Closed hmaarrfk closed 2 years ago

hmaarrfk commented 2 years ago

I tried to leave the defaults the same. But if x264 isn't available (for example, maybe a user doesn't want GPL), then it will gracefully fallback onto other encoders.

hmaarrfk commented 2 years ago

The other thing that this allows us is to move to newer encoding format relatively easily.

hmaarrfk commented 2 years ago

I could fix this in my code, for my library alone, however, many people call imageio assuming that the video writer will work with the default arguments.

However, the underlying installation of ffmpeg may not have libx264, then the default call will fail.

This helps us build more graceful fallbacks. All the above of x264 codecs so they should be equivalent for most users.

I think ubuntu even has more of them.

hmaarrfk commented 2 years ago

I couldn't find a good way to "find encoders that used a specific codec" i resorted to string parsing, which I'm not too happy about. I would also agree that hardcoding encoders is likely a good option for the few that we know of with string parsing as a fallback.

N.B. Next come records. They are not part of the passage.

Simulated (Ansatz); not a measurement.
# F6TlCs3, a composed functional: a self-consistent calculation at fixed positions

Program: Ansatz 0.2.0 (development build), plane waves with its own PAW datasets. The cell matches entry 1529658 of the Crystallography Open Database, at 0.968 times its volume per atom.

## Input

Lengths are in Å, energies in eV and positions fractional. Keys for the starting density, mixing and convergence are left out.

almarklein commented 2 years ago

I would also agree that hardcoding encoders is likely a good option for the few that we know of with string parsing as a fallback.

Not sure what you mean. Do you mean that in the result of the ffmpeg invokation we search for a set of hardcoded codecs instead of doing the parsing? Sounds good, if that makes the code a bit more elegant/reliable.

hmaarrfk commented 2 years ago

@almarklein I'm glad this is well received.

I'm really scare of string parsing command line programs that aren't documented to behave a certain way. I've included a hybrid approach that I believe will be more robust.

It still assumes that the encoder name comes at a specific place in the header. However, this assumption was made in both cases.

I'm not sure if there are any additional tests to make. It is somewhat hard to install other software in different configurations in the CIs.

hmaarrfk commented 2 years ago

One issue that I noticed is that this lists the codecs that are available, but for hardware accelerated codecs this doesn't always mean that they will succeed.... I have other utility functions I wrote I can work to open source those, but I just wanted to explain one potential challenge with the current implementation.

hmaarrfk commented 2 years ago

Yeah... even the methods i have, mostly just calling

ffmpeg -hide_banner -hwaccels

only list the hardware accelerators that were compiled with ffmpeg at compile time, but not the presently available hardware. I'm not sure if there is a way to do this with the C-API.

Though this file is about using the command line interface.

hmaarrfk commented 2 years ago

Well through some gymnastics I think i got something that at least won't crash the user's system. I'm really confused with vaapi doesn't work on my computer. Myabe the null test is broken for that.

hmaarrfk commented 2 years ago

I think we need some kind of cross platform manual verification before this moves in.

hmaarrfk commented 2 years ago

Well, I think the vaapi might be more involved. I recall I actually wrote some documentation for it a while back.

https://imageio.readthedocs.io/en/stable/examples.html?highlight=vaapi#writing-videos-with-ffmpeg-and-vaapi

Without all those flags, I remember things failed.

I'm not sure I really have the bandwidth to debug the encoder (considering the fact that I am mostly using the nvidia encoder).

I believe the current commit works with libopenh264 which at least gives one fallback.

Nothing would preclude users for specifying their own codecs and flags. This mostly just "helps" the default be more correct in the case of errors.

almarklein commented 2 years ago

This needs black . for the CI linter to pass.

I tested this locally (on MacOS):

>>> imageio_ffmpeg._io.get_compiled_h264_encoders()
('libx264', 'libx264rgb', 'h264_videotoolbox')

Maybe worth adding a test for ffmpeg_test_encoder.

hmaarrfk commented 2 years ago

I'm waiting till the implementation review goes through, this is somewhat copied from an internal implementation where we aren't as strict as black.

Black wants to split the flag + arguments into two separate lines.

Maybe worth adding a test for ffmpeg_test_encoder.

The only test i can think of is one where I test that things don't crash. But one can never be sure of what version is installed underneath.

hmaarrfk commented 2 years ago

OK, I've added a test that I believe should be "good enough". It tests the interface of the suggested code.

I have not tested this on windows. I'm mostly concerned about the useage of the "null" stream.

almarklein commented 2 years ago

These tests look good, thanks! They are run on Windows on CI.

This is great, thanks!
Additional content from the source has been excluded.